MiSTings and More

A Concise Glossary of Copspeak

This is not a lexicon of law-enforcement terminology. I’m interested in a more insidious pheno­menon: people who have nothing to do with law enforcement, using copspeak because they sincerely believe it to be English.

The best source for this form of copspeak is courtroom TV. But not just any show. It is relatively rare on People’s Court, whose litigants have already filed small-claims cases and are therefore integrated into the social/legal/linguistic system. The vast majority speak educated adult English—or, at least, the educated adult version of some human language. Instead, look for copspeak on shows like Judge Judy, America’s Court, or other quasi-court of your choice. Litigants on these programs tend to exist outside the mainstream, in a world where the only redress for your grievances is a staged facsimile of a courtroom.

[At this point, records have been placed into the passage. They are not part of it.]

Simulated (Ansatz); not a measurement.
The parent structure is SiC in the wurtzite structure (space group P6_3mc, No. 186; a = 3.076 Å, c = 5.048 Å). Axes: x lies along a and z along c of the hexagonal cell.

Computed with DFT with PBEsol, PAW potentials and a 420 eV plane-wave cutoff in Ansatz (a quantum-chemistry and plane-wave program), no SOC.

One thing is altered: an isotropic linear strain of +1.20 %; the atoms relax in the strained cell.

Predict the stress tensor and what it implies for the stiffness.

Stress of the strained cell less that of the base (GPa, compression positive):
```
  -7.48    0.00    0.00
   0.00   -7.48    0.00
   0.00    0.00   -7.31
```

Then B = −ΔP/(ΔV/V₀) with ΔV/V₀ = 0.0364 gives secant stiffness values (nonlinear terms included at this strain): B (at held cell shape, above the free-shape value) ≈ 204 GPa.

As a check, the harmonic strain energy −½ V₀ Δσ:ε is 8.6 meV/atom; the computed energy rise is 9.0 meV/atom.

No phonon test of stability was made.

This list does not include usages that reflect simple errors or misunder­standings, such as “harass” for “annoy” or “bother”, “defame” for “insult”, or “bipolar” for “tempera­mental”. And, of course, it doesn’t include genuine law-enforcement usages like “cooperate” for “comply” or “the suspect” for “the perpetrator”.

You may be surprised at how short the list is. I was. A few basic substitutions, and you too can talk like a TV litigant.

Nouns

altercation
fight
verbal altercation
argument
male companion, female companion
the person you were with, even when you know their name. Gender is always specified.
funds, funding
money

“I didn’t have the funding” = “I couldn’t afford it.”

individual
person
place of employment
work

“He called me at my place of employment” = “He called me at work.”

(the) residence, (the) home
your own house or apartment. Never means a residential facility or nursing home.
statement
an utterance of any kind

A “statement” can be anything from a remark made in ordinary conversation to an exclamation of distress. The one thing it never means is a formal statement given in the course of an interview, such as by a reporter or the police.

vehicle
car, truck

Verbs

advise
tell

Verb of saying (transitive). Note “He advised her that the car had crashed”, not “He advised her about what action to take.”

enter
go in
exit
go out
express
say

Verb of saying. Note “He expressed that he was angry”, not “He expressed his anger.”

proceeded to X
Xed

The simple past does not occur. “Proceeded to . . .” is used for single (perfective) actions. For ongoing (imperfective) states, use the pluperfect: “She had known that I had not liked her” = “She knew that I didn’t like her.”

purchase
buy
state
say

The most common verb of saying. See notes under statement (noun).

Other Words and Phrases

intoxicated
drunk
multiple
many

(on) multiple occasions = many times, often

was unaware (that)
didn’t know (that)

Introduces indirect discourse: “I was unaware that he had not paid rent”, not “I was unaware of his payment history”.